The Cost of Async and Await
Asynchronous techniques can offer significant improvements in an application’s overall throughput, but it isn’t free. An asynchronous function is often slower than its synchronous alternative and unless care is taken it can also add significant memory pressure. Stephen Toub of MSDN Magazine has recently covered this topic in an article titled “Async Performance: Understanding the Costs of Async and Await”.
One of the most significant advantages of managed code over native C++ is the ability to inline functions at runtime. The CLR’s JIT compiler can even inline functions across assemblies, significantly reducing the overhead for the fine-grained methods that OOP programmers prefer. Unfortunately the very nature of an asynchronous call means that delegates cannot be inlined. Furthermore, there is quite a bit of boilerplate code involved in setting up an asynchronous call. This leads to Stephen’s first suggestion, “Think Chuncky, Not Chatty”. Just as if you were crossing a COM or p/invoke boundary, you should favor a few large async calls over lots of small ones.
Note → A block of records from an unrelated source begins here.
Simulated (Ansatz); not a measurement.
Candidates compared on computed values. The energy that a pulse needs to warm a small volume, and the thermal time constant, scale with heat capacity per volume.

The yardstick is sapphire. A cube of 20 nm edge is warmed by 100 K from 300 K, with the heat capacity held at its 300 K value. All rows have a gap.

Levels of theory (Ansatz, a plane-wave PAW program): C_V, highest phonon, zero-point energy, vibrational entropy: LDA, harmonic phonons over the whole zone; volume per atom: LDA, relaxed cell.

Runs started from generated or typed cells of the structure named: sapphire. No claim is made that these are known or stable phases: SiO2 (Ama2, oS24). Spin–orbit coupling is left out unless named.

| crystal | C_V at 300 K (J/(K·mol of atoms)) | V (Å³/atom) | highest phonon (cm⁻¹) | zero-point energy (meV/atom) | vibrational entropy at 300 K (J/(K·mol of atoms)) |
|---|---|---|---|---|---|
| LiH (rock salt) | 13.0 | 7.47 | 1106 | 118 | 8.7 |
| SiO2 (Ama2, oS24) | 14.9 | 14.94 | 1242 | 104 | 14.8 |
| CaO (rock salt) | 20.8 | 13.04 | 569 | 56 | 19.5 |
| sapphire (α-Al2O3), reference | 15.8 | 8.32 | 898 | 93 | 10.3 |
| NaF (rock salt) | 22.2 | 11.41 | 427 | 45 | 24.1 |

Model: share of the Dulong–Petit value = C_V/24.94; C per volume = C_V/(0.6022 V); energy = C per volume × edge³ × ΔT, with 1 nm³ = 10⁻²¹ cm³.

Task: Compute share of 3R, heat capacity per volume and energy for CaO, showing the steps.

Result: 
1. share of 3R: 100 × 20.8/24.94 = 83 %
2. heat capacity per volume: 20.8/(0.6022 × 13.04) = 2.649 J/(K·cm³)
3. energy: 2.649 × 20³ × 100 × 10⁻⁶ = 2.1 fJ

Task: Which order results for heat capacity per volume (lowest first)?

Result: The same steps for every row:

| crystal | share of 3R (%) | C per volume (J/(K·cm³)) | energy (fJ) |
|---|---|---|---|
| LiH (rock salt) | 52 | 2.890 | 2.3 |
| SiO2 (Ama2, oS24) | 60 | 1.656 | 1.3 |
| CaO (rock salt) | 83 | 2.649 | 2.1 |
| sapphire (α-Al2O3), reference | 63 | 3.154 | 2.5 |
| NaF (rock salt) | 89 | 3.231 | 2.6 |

There are numerous ways in which the asynchronous patterns can allocate memory without the developer explicitly using the new operator. If left unchecked, these allocations can lead to excessive memory pressure and unwanted delays as the garbage collector tries to catch up. Consider this signature and return statement from a subclass of Stream:
public override async Task<int> ReadAsync(…)
Not shown is the implicitly created Task object that is used to wrap the integer being returned by the Read method. In his article, Stephen shows how to reduce the memory overhead by caching the last Task<int> object and reusing it.
Another cause of unexpected object allocation and retention is the use of closures. In C# and VB closures are implemented as anonymous classes that contain the anonymous and asynchronous functions declared in the method. Locals variables needed by those functions are said to “closed over” or “lifted” into the anonymous class. An instance of this class has to be created for each time the parent method is called.
However aggravating extra allocations may be, the problems don’t end there. Normally objects referenced by local variables are eagerly claimed, the GC can collect them as soon as it is clear that they won’t be used again in the current function. Since the “locals” used by an asynchronous functions are actually fields on an anonymous class, they must be retained for the duration of the call. If this takes several seconds, which is not uncommon for an asynchronous call, the anonymous class may be inadvertently promoted to the more expensive generation 1 or 2. If this becomes a problem Stephen recommends explicitly nulling out locals as soon as they are no longer needed.
The third issue that Stephen discusses is the concept of contexts, specifically the synchronization context and the execution context. His article shows how library code can obtain a performance boost by intentionally ignoring the synchronization context via the ConfigureAwait method and avoiding things that require capturing the execution context.